SR: When you were accepted into Stanford University, you chose to major in Psychology and Computer Science despite having interests in literature and creative writing. Please discuss why you chose to pursue degrees in the sciences rather than English.
ES: Because I knew they were going to make me speak up in English classes! I was very shy, very insecure about my English, and at Stanford, I was up against some of the brightest minds in the country who could argue about anything all daylong. To my own detriment, I refused to expose myself to that kind of growing, and chose the easy way out. I was always interested in Psychology, so that came naturally. Computer science I picked because I thought it was easy, and you could just go to class and sit without having to say a word. It took me many years (including seven as a software engineer) to finally acknowledge that I had no love for computers, and thankfully, it wasn't too late to change my life then. I still regret that I didn't have more of a formal training in English. But I try to make up for it by reading anything I can get my hands on.
SR: Looking back at your academic experiences in the university, how were you able to practice your creative writing skills when you were on a distinctly different career path?
ES: Again, my reading saved me. Event though I'd made the incredibly foolish decision to stop writing once I chose to pursue computer science, I was still very much in contact with the written word through my reading. I think it was Toni Morrison who said that writing is an extension of reading, and she was absolutely right. Even when you're not composing your own words, by reading you are being immersed in syntax and grammar and metaphors, and you can't help but absorb it all. Reading again saved my life after I began working as an engineer, when I could find nothing but tedium day in and day out. The only thing I looked forward to at the end of the day was picking up a book, and gradually, that ignited my desire to write again.

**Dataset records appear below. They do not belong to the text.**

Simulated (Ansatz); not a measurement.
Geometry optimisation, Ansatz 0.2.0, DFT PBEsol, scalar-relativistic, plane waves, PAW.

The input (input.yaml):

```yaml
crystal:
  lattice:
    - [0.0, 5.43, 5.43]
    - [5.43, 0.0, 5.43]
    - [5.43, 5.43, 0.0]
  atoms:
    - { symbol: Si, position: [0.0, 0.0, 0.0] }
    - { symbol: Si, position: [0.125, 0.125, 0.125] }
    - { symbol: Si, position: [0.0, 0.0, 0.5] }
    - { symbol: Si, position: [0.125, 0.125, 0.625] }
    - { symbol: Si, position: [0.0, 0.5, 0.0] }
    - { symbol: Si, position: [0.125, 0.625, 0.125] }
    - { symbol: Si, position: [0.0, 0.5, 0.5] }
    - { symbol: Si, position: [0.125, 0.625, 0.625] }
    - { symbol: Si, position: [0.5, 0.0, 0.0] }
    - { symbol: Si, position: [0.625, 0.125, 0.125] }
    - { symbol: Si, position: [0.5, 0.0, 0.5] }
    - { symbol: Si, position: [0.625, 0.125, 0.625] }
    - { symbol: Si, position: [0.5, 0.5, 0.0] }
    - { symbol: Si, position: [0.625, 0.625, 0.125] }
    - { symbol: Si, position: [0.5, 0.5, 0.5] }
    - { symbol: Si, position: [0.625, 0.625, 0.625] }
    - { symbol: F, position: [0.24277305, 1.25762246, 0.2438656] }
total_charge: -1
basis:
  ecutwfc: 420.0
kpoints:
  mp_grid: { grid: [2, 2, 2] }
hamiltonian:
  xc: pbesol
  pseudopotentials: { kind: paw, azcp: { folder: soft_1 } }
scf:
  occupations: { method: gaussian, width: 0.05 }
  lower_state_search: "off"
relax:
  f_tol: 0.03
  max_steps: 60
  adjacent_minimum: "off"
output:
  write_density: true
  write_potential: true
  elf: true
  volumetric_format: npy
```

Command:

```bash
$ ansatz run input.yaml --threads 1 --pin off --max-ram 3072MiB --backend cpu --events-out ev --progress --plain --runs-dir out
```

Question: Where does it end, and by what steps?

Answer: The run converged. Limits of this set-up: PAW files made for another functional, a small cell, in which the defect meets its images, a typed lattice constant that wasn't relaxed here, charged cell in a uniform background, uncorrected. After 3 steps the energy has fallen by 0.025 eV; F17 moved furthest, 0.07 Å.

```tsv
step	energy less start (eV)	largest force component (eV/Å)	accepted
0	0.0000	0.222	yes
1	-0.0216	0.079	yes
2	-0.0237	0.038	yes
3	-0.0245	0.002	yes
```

SR: You relate in an interview with Nick Leshi on his Open Salon blog that you've attempted other novels before the success with Of Bees and Mist. How is Of Bees and Mist different from or similar to your initial writing projects? What makes it unique from your other endeavors?
ES: I was willing to take more risks with Of Bees and Mist, and I wasn't afraid to go down paths that I wasn't comfortable exploring before. Also, by the time I got to Bees, I'd been practicing writing (on the sly, no less) for five or six years while working as a software engineer, so I knew more about the craft than when I started. I taught myself how to create characters that might resonate with readers, and the writing itself was different, more assured and precise. As cliché as it sounds, I felt that I'd found my voice. One thing I didn't do that might have helped me considerably was I didn't join a writing group or even tell anyone that I was writing a book. My shyness prevented it. Had I done it, I might have discovered a wonderful mentor or two along the way.
SR: In the Nick Leshi interview, you also mention that because of the prominent anti-Chinese sentiment in Indonesia, “for many years I couldn't find an outlet for all that cultural stuff that was building up inside of me.” What are some of the benefits and/or challenges of writing as opposed to orally relating these events?
ES: I think committing something to paper gives it more power, more authority, than simply recounting it orally. There is something about the written word that arrests people more than speech. Also, writing lasts longer than a talk or a discussion, and has the potential to reach more people. Once you pass a story along orally, it becomes second-hand, and it brings up questions of authenticity, but if you pass a piece of writing around,it's still original, and the experience it describes remains authentic. But then again I'm writer, not a politician, so of course I'm biased.
SR: From your article, “My Grandmother's Reign of Terror,” in a March 2010 issue ofThe Guardian, I can see how Of Bees and Mist is in some ways autobiographical. What are the ways in which you insert yourself in the text other than as the observing narrator?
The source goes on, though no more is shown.